This book tells children what people like Viola were and are doing, and it assures Black children that they are, indisputably, worthy of having a voice.
Have I Ever Told You Black Lives Matter? is a book for this time and always. It is time for all children to live and breathe the certainty that Black lives matter.
About the Author
Shani Mahiri King (Miami, FL) is a law professor at the University of Florida, where he is director of the Center on Children and Families and an Associate Director of the Center on Race and Race Relations. Shani is the father of a nine-year-old daughter and a six-year-old son, for whom he wrote the picture books Have I Ever Told You? and Have I Ever Told You Black Lives Matter?
Bobby C. Martin Jr (Brooklyn, NY) is co-founder of Champions Design, a branding and design agency headquartered in New York City, where he has worked with a wide range of clients including Dartmouth College, For Freedoms, the Girl Scouts, MTV, the NBA, and The Studio Museum in Harlem. In 2019, Champions Design was named one of the 30 Most Important Companies in Design by Fast Company. Bobby has won numerous international awards from the AIGA, Art Directors Club, Communication Arts, D&AD, and the TDC, among others. He is a faculty member at the School of Visual Arts, where he earned an MFA. Bobby’s design credits include the June 24,2020 New York Times Sunday magazine cover “What Is Owed” and the February 2020 cover of The Atlantic magazine honoring Martin Luther King Jr.
Black history and culture come alive in this celebratory biography, whose fresh, pop art-style bursts with color and creatively sized and set sanserif font, which is as much a part of the illustrations as the many portraits and sleek silhouettes. Taking cues from the street art created during recent Black Lives Matter protests and say-their-name campaigns born of racism and such tragedies as the murder of Breonna Taylor, this book powerfully reflects current events and attitudes, while raising up Black Americans past and present. Over 116 figures are name dropped within an inspiring array of fields, literally filling the space with a host of groundbreaking individuals: dancers, journalists, writers, community activists, lawyers, politicians, judges, artists,and illustrators. As readers turn each page, they will notice enlarged text, typically a famous quote or affirming rallying cry, accompanied by a list of names connected to that spread's topic.Teachers will find this an excellent book to use with students, both as a springboard for Black history lessons and cross-curricular studies as well as inspiration for research projects and creative activities for students, like creating their own #BLM word clouds or Black history collages of famous leaders. A brief biographical listing for each person featured in the text rounds out this empowering, fiery speech of a book.

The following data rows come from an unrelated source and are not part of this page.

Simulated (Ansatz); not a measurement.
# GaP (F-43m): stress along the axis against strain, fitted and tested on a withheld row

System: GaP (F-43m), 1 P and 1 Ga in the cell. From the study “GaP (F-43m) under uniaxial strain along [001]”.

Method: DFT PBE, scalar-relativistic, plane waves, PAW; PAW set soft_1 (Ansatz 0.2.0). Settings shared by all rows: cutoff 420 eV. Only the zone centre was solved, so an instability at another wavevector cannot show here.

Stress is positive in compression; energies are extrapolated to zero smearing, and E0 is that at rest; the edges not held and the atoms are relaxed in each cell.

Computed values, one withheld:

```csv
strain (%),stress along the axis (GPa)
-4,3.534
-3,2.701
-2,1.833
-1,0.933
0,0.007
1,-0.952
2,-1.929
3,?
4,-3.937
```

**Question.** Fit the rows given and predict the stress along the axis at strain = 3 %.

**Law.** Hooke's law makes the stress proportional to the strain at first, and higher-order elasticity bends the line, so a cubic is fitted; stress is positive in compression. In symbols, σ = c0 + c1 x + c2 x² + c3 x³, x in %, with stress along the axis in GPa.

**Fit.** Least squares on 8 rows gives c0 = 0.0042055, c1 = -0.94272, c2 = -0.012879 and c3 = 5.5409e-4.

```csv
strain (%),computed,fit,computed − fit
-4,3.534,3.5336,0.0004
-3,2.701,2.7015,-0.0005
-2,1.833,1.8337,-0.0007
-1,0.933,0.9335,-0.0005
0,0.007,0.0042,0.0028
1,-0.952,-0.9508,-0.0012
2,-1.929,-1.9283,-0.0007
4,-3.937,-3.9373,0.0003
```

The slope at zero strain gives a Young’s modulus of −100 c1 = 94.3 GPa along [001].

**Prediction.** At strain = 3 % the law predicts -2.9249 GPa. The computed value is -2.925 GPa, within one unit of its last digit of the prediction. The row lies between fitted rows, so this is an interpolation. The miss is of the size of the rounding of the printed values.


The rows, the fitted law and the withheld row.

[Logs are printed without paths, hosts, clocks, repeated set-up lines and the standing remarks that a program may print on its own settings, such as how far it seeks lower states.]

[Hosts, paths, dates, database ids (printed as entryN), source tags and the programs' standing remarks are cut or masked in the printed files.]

— Tiffany Flowers - Booklist (Starred Review)
This book is alive. Reading it - and it must be read out loud - gives your voice meaning and poetry. King's powerful words, combined with Martin's vibrant graphics, feel like a parade, a celebration, an inspiration and an affirmation - Black lives matter.
...The book’s narrative rhythms portray time as a river of swirling currents as opposed to points on a straight line. King’s long view of history connects the past strongly to the present, and vice versa. A mention of Colin Kaepernick expands to include Tommie Smith and John Carlos, Black athletes who bravely protested at the 1968 Olympics. A mention of Ida B. Wells sends us cascading through generations of journalists who have followed in her stead, including Charlayne Hunter-Gault and Yamiche Alcindor. In the world King has created, Jean Toomer occupies the same space as Jacqueline Woodson, and it’s but a small leap from Josephine Baker to Gregory Hines. At strategic intervals the narrator wisely reasserts — plainly — that Black lives matter...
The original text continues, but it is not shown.